TC President Arthur Levine has appointed a task force of faculty, staff and students to review recommendations and to set goals on how to enhance the sense of community at Teachers College.
TC President Arthur Levine has appointed a task force of faculty, staff and students to review recommendations and to set goals on how to enhance the sense of community at Teachers College.

Over the course of the year, concerns about diversity and the sense of community at TC were expressed by staff, students and faculty, including Barbara Wallace, Associate Professor of Health Education. The Faculty Executive Council Subcommittee on Race, Culture and Diversity brought in a consultant to help it conduct a study of campus climate at TC. Levine held a series of lunches with faculty to discuss the matter.

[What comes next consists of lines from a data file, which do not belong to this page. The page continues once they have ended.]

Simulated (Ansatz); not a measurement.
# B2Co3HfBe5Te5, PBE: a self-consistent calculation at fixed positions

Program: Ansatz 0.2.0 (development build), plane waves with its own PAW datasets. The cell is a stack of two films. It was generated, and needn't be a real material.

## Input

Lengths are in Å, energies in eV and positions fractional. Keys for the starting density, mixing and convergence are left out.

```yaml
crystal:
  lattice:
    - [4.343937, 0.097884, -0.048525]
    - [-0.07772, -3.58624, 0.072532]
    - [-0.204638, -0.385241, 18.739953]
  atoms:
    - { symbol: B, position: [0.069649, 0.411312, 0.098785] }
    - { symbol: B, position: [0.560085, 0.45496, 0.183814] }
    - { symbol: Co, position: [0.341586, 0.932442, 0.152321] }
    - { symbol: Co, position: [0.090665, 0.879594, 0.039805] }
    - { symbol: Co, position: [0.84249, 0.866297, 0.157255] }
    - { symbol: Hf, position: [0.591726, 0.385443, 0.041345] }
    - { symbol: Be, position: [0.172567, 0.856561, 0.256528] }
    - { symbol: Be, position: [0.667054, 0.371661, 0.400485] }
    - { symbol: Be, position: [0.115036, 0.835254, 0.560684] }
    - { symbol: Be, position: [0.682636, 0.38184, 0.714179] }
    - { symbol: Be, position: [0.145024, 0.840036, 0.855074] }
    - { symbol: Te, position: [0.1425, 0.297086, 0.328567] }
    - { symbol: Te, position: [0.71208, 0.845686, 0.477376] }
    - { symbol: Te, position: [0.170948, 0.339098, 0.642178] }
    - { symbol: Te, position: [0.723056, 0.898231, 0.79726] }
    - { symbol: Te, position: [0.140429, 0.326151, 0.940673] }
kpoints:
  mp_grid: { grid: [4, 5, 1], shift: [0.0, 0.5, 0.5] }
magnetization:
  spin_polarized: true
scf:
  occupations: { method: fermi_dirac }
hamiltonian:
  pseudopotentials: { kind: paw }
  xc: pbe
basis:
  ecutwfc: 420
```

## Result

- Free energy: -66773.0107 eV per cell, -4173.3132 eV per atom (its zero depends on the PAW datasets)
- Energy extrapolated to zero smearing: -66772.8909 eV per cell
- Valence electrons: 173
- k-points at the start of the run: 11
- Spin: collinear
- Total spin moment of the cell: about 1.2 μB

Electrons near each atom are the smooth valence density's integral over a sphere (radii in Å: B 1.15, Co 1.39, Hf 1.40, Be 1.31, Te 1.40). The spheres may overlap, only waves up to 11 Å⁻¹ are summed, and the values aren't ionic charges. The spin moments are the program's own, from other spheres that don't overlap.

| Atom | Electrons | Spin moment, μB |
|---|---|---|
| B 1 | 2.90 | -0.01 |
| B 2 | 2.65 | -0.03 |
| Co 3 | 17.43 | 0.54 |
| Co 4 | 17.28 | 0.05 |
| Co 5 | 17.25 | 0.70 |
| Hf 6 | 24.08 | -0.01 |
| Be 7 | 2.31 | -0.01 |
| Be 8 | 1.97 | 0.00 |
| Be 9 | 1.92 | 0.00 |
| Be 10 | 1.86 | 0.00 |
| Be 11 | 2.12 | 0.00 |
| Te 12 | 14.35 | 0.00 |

In February, Levine sent a letter to the TC Community describing his ideal for Teachers College-adding that "no college will ever fully achieve this ideal." But he said: "Together we can bring Teachers College much, much closer to our collective hopes." And he called on members of the TC Community to offer suggestions on what could be done.

"I received e-mails, letters, office visits and impromptu conversations in the hallways and on the street. I heard from individuals and groups, from faculty, staff and students. All in all, I heard from at 130 different people. Given the informal conversations and the uncertainty about the size of the groups that wrote, this is a conservative estimate," Levine said in a letter distributed to faculty and staff in April.

The community responses ranged from there is no problem to concerns expressed about isolation, civility, changing culture, professional development, job performance and status differences. The list of recommendations for improvements was just as long and varied from teaching TC history, and recruiting more faculty and staff of color to providing more professional development.

"The task before us now is not one of merely choosing the most appealing items from the menu," Levine said in the April letter. "As a community, we can view this spring's conversations on community and diversity as a problem. That is, a dust up to be gotten past or a headache to make go away. Or, alternatively, we can treat them as an opportunity, a chance to make our College richer in diversity and stronger as a community."

"As President," he continued, "I have the power to act alone to stop some bad practices from occurring. But many of the positive acts proposed require collective action by the members of the community. They require community ownership and affirmation."

As a next step, he invited several members of the TC community to help him fashion a plan for enhancing diversity and the quality of community at TC. The task force is headed by Peter Coleman, Director of the International Center for Cooperation and Conflict Resolution. Other members include Leonard Blackman, the College Ombudsman and Professor Emeritus of Education and Psychology and Professor Wallace.

Levine asked the task force to report back to him before the end of summer so that he will have time to work with committee members on a final recommendation to be presented to the faculty, staff, students and TC Trustees in the fall.